Wednesday, June 20, 2012

Financial Pet Peeves

You all know that I am a person … with opinions. I think I am generally pretty good about admitting when I’m wrong (once I get past my stubbornness and see the light). Generally when it comes to personal finance and money, I recognize that when people do things I find crazy, it’s generally because they have different financial goals, or even more likely because they haven’t thought through the financial ramifications of their actions. Or they don’t care (which is basically the same thing).

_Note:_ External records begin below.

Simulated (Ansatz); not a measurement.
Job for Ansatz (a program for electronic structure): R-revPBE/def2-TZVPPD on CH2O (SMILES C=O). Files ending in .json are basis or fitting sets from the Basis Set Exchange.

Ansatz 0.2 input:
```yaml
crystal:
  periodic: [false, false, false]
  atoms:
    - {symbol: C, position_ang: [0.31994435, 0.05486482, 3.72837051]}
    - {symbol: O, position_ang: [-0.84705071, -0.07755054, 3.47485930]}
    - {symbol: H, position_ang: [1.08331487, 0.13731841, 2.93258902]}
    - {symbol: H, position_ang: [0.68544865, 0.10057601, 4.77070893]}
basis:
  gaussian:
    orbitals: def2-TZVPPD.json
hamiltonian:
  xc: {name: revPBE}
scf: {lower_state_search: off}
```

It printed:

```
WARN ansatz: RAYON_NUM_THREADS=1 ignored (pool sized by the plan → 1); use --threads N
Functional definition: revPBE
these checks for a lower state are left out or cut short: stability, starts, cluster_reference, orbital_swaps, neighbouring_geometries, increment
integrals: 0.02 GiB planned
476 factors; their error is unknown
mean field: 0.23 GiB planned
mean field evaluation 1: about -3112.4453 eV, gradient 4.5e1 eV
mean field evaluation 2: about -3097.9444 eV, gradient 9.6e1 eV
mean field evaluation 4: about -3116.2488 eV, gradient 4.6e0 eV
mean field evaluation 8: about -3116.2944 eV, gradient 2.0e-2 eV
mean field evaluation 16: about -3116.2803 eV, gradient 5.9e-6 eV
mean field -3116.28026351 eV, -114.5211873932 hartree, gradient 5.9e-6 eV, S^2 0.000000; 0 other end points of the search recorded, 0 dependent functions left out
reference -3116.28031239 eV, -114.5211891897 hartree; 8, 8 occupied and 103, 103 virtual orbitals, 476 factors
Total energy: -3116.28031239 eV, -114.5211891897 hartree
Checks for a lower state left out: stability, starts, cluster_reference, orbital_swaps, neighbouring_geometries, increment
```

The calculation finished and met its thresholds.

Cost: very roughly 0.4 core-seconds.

There are, however, two lines that I’ve heard more times than I can count (and more times than I would have liked to), that drive me absolutely nuts. They’re my financial pet peeves – grounded in indignation because I think the statements are wrong, but they also cause me an inordinate amount of displeasure. (For reference, my biggest non-financial pet peeves is people using the wrong your/you’re and their/they’re/there – I AM JUDGING YOU AND YOU LOOK STUPID. Ahem.) Here goes: two very very annoying phrases, and one misguided one, and the reasons why I may just punch you if you say them to me.

“Buy stocks now – they’re so cheap relative to bonds.”
The Fed model, in essence, is a tool to understand optimal allocation of equities (stocks) and bonds. It compares the earnings to price ratio of the stock market to that of long-term government bonds. When the earnings yield (earnings to price ratio) is higher for equities than for bonds, investors should shift their money from bonds to equities. Hence right now, you hear the outcry of “stocks are so cheap – buy them now!!!111!eleven”. My financial advisor brought up the value of stocks (especially currently), but for a different reason: dividends, while historically low, have been increasing at a prodigious rate. And with perhaps 50% of future returns coming from dividends, payouts do matter.

I personally find the Fed model to be problematic. One big reason: it lacks predictive power, and is unable to predict long-term stock returns. I’m a proponent of Graham/Dodd’s value investing paradigm, which of course Warren Buffett also follows, stating that you should look for companies that are earning more than their ‘intrinsic’ value. At a very conservative level, this means that a company making 1M that would sell for 2M if it closed and its inventory/components were sold off, would be a better purchase that a company also making 1M but intrinsically valued at less than that.
Point is, the relative changes in earnings yield between stocks and bonds mean something. And really, as far as investing goes, largely anything could be a good investment, depending on the price you pay. For that reason, when people are fearful of the market because stock prices have dropped, that can actually be the best time to buy. (“Be greedy when others are fearful”) Still, people are just spouting off this phrase as though we can now say something definitive about all stocks – if you are one of them, please calm thyself.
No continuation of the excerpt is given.